More than half of the world's 1.67 billion Internet surfers will find their life online getting a little easier soon, because they will no longer need to use English or any other Latin script to find Web pages. Users will be able to find sites by typing or searching for Web addresses in their own script such as Chinese, Japanese, Arabic or Korean.
Icann, the Internet Corporation for Assigned Names and Numbers, decided last week to support full addresses in non-Latin characters. Countries can apply to register tehse internationalised domain names from November 16. Other top-level names, including those ending in.com,.net and so on, will similarly be available in the coming years.
The faster-growing non-Latin user community can no longer be neglected. Beyond the ease of use and convenience, benefits will include at least symbolic equality on the Net. For them it promises a world of difference. For Latin surfers, however, not much will change. They will not, in any case, type non-Latin addresses to access content in languages they do not comprehend.
Cyberspace, nevertheless, is as dynamic as it is unpredictable. The social, cultural and commercial ramifications of what Icann called "the biggest technical change" in Internet history will become obvious only in the long term, if not in hindsight.
An immediate consequence is that it will promote communication among, and therefore attract more, non-Latin users. Sheer numbers are what are often needed to drive Internet innovations. Take Google for instance, it gets a cut every time a user clicks on advertising appearing alongside results from searches they make through the billions of Web pages it indexes.

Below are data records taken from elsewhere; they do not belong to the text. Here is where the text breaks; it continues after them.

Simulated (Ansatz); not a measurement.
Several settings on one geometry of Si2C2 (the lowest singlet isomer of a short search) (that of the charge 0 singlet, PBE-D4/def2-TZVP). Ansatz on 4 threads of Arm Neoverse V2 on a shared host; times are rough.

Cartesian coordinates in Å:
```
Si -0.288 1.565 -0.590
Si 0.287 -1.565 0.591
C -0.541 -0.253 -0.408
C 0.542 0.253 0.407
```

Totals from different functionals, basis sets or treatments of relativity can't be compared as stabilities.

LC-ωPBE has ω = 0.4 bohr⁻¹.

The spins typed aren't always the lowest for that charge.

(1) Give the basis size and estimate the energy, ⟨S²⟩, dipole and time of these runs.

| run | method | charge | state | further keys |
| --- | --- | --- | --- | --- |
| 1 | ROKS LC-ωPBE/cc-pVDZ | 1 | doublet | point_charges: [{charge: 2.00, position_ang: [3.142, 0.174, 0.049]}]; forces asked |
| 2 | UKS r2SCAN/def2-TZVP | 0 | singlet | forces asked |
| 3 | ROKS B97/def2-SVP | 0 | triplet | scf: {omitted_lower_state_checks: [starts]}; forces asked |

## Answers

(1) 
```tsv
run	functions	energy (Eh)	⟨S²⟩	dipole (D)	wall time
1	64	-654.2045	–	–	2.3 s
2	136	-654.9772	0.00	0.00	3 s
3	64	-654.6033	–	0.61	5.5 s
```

Chinese domain names might enable Chinese to overtake English. If so, they will help the virtual economic epicentre to move eastward, the same direction that the real economy is going in the current global realignment. The Chinese market will be hard to ignore online as well as off-line. Singapore is favourably placed linguistically to compete. Singaporean enterprises should not neglect building Chinese e-commerce sites if they want to communicate with and sell to that market. For added customer convenience, they should also adopt Chinese Web addresses.